ANISE OIL PEPPERNUTS 
2 1/2 lbs. dark Karo syrup
4 eggs
1/2 lb. butter
3 tsp. baking soda
1 tsp. genuine anise oil
1/2 tsp. cinnamon
1/2 tsp. ginger
1 lb. sugar
5 lbs. flour
1/2 lb. lard
1/2 c. sour cream
1 lb. chopped nuts
1/2 tsp. cloves

Bring syrup, sugar, butter and lard to a boil. Cool, combine sour cream and soda, eggs, flour and anise oil. Let dough stand overnight. Form into rolls, cut and bake. (Althea recommends placing the rolls on sheets of waxed paper and freezing until you are ready to proceed and then dipping your knife in cornstarch as you cut them so the dough will not stick to your knife. It is not necessary to turn the peppernuts over after cutting. They needn't be separated by very much. This is a large recipe, enough for all the grandchildren.)

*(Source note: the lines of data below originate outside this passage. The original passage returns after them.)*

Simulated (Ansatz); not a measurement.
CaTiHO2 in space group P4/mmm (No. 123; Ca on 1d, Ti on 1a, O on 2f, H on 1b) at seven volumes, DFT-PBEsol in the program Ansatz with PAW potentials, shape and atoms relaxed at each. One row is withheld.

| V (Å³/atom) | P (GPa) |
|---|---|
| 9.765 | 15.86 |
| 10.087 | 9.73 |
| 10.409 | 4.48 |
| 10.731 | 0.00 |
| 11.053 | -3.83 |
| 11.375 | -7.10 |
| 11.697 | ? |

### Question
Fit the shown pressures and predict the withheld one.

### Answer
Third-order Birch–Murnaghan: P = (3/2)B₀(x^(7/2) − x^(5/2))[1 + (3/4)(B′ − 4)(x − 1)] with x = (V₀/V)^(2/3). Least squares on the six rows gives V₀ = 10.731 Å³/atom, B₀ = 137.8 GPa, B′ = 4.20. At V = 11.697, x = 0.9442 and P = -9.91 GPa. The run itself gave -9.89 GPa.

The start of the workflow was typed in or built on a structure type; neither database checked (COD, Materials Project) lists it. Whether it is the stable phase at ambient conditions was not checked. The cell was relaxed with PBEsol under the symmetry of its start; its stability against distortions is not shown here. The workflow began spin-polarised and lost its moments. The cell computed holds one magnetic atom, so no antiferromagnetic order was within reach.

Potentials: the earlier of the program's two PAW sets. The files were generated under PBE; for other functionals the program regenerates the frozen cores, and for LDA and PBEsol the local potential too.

Bake in a 350 degree oven for about 9 minutes. The following additional spices may be added:

2 tsp. cardamom (ground)
1 tsp. anise seed (instead of oil)
1/3 tsp. nutmeg
2 tsp. salt
2 tsp. black pepper
1 1/2 tsp. cinnamon
No ginger

The size of the peppernuts depends on the width of the roll.